Summary and Price Action Rundown
Global risk assets are mostly higher this morning as investors monitor generally encouraging manufacturing data from China and the EU, though varied price data and pronounced dollar weakness represent a challenge to central banks. S&P 500 futures point to a 0.3% higher open after the index edged 0.2% lower yesterday, paring its year-to-date gain to 8.3% and backing off Friday’s all-time high. Equities in the EU are posting upside as well, while Asian stocks were mostly higher overnight. A broad dollar index is extending its declines to a new 28-month low, while longer-dated Treasury yields are hovering near the top of their recent range, with the 10-year yield at 0.72%. Brent crude is advancing back toward $46 per barrel.
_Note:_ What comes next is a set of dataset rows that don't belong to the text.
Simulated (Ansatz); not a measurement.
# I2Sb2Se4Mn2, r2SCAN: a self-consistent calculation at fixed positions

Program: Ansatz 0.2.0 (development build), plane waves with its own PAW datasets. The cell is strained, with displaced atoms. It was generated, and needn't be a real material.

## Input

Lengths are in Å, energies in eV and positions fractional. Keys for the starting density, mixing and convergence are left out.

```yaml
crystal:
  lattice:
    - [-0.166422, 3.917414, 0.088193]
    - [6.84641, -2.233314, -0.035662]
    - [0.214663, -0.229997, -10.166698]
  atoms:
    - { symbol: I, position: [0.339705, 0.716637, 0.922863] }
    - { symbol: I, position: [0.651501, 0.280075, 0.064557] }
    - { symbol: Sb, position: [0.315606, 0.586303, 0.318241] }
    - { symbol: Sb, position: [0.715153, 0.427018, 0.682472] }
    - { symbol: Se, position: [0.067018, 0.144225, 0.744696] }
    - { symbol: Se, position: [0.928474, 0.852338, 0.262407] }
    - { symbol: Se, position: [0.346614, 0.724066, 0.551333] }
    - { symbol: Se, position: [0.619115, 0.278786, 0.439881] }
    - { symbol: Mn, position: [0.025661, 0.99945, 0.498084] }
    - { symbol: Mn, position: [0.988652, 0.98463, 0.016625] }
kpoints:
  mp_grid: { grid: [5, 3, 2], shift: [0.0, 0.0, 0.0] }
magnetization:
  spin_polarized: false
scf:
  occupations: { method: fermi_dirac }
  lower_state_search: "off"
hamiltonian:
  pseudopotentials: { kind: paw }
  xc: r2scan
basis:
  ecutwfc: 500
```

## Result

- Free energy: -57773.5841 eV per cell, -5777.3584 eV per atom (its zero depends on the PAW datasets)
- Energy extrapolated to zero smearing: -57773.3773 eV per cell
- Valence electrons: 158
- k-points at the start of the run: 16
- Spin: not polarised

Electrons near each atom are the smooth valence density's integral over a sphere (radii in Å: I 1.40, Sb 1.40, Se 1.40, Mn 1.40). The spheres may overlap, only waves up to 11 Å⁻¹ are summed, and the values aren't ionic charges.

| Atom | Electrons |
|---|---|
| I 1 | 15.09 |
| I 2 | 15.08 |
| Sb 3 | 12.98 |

Solid Global Factory Data Reflects Crosscurrents Amid the Recovery
Another reading of China’s purchasing managers’ indexes (PMIs) for August, as well as finalized EU PMI readings, signaled ongoing recovery though some details were more nuanced. China’s privately-compiled Caixin manufacturing PMI for August, which features more input from mid-sized and private sector enterprises than China’s official PMI gauges, topped expectations, printing 53.1 versus a forecast of 52.5 and July’s 52.8. This marks the fastest pace of expansion for this series in nearly a decade. For context, PMI readings over 50 denote expansion in the sector. This bettered the official version of the manufacturing PMI released yesterday, which remained muted and slightly undershot expectations at 51.0. In the EU, the final prints of August manufacturing PMIs roughly matched their preliminary estimates, though Germany’s was revised down tow 52.2 from 53.0 and France was revised up from 49.0 to 49.8. This left the EU-wide August manufacturing PMI unchanged from its initial reading at 51.7. However, among the sub-indexes of these relatively encouraging EU factory PMIs, analysts point to notable weakness in the employment gauges. Later this morning, final prints for August’s US Markit manufacturing PMI will be released, as will the alternate metric of ISM manufacturing PMI, with both expected to stay firmly in expansionary territory.
Deepening Contrasts in EU and US Inflation Data
With the Fed putting US inflation metrics in the spotlight by revising its definition of price stability, the downside surprises in EU inflation raise the stakes for the European Central Bank. August consumer price index (CPI) for the EU sank into negative territory at -0.2% year-on-year (y/y), missing estimates of 0.2% y/y and declining from 0.4% the prior month. The core CPI reading, which strips out more volatile components, was 0.4% y/y but still missed a forecast of 0.8% and was down from 1.2% the prior month. The month-on-month pace of CPI remained at -0.4%, matching the disinflation rate of July. These readings, however, are not undermining the euro this morning, as the single currency reaches a new high versus the dollar since May 2018, with this appreciation trend representing a headwind to the reflationary efforts of the European Central Bank (ECB). Market-based gauges of longer term inflation expectations in the EU remain relatively depressed, though they have recovered significantly from the doldrums of the spring. Former ECB President Draghi’s favored metric, the EU 5-year/5-year forward inflation swap, has clawed its way back from 0.7% in March to 1.3%, but this remains near the bottom-end of its historical trading range and far from the ECB’s 2% inflation target. Meanwhile, the most recent slate of US price data from July registered broad upside surprises, with core CPI reaching 1.6% y/y. Though this reading also remains well shy of the now average 2% inflation target of the Fed, market-based gauges of US inflation expectations are generally back to levels close to or above 2% and the declining dollar is a tailwind for reflation.
Additional Themes
Australian Central Bank Retains Easing Bias – Although key rates and the ongoing asset purchase program were left unchanged in their meeting overnight, the Reserve Bank of Australia expanded its loan program for banks and the accompanying communications suggested that options for additional easing are being considered. The bias toward additional easing did little slow the Australian dollar’s ongoing ascent versus its US peer, with today’s slight appreciation registering a new high for Australia’s currency since June of 2018.
Beijing Weighs in on TikTok Buyout – Late last week, China’s Commerce Ministry expanded its list of restricted technologies for export to cover TikTok’s functions, effectively allowing it veto power over any potential sale of the US business of the app to suitors like Microsoft and Oracle. Chinese officials have likened the prospective sale to thievery, as the impending ban on the social media platform by the Trump administration precipitated the bidding. This adds an additional layer of complexity to a deal that analysts already expected to be a challenge to complete by the September 15th deadline imposed by the White House.